How Could This Happen?
About 9 years ago I was still healing from the loss of our identical twin daughters, after they died from Twin Twin Transfusion Syndrome.
I turned to the Pregnancy and Infant Loss Community of support on Facebook. At the time that is all the support I had, as the in-person counselor wasn't helpful and only made my husband and I feel worse.
I remember reaching out to several organizations that were available at the time for keepsakes. It was before Mother's Day that there was a new organization that was offering keepsakes in memory, even took money from loss parents, only to make an unfortunate announcement soon thereafter that there was a delay, and then basically ghosted everyone. People lost money, and were scammed out of keepsakes in memory of their children. My heart sank then and I felt so taken advantage of.

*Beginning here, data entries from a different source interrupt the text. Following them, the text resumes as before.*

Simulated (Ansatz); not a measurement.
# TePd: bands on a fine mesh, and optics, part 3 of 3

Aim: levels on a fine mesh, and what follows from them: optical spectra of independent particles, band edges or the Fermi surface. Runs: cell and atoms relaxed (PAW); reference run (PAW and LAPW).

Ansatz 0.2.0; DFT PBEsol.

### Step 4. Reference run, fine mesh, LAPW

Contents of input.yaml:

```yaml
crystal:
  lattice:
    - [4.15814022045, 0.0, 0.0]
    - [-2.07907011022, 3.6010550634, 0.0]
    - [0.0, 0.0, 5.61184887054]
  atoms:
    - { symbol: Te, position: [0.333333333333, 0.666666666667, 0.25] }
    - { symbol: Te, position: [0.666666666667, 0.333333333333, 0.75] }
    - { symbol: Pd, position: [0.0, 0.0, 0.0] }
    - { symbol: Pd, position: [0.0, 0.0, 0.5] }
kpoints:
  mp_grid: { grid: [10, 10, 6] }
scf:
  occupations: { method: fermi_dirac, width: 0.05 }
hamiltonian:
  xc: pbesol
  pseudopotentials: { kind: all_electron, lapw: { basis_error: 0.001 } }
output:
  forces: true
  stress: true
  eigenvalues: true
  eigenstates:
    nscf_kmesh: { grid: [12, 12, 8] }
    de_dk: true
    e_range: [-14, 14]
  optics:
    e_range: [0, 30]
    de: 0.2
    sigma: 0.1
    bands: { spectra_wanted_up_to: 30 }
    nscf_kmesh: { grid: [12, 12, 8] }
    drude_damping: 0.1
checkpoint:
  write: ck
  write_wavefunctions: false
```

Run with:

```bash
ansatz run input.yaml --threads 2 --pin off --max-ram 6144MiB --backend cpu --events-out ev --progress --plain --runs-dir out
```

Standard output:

Since then I've been very careful in who I reach out to, especially when sending in items in memory of my children. I worry the same thing has happened again and my heart feels like it has sank to the bottom of the ocean. It leaves me saying to myself, "How could this happen?". It feels like I'm losing my daughter Noelle all over again. My trust also feels shattered. I am having many feelings and what is sickening is I'm not alone in this, as it sounds several hundred are as well.
I still have hope that something positive will come of this and don't want what I sent in memory of my Noelle, that is irreplaceable, to be gone forever.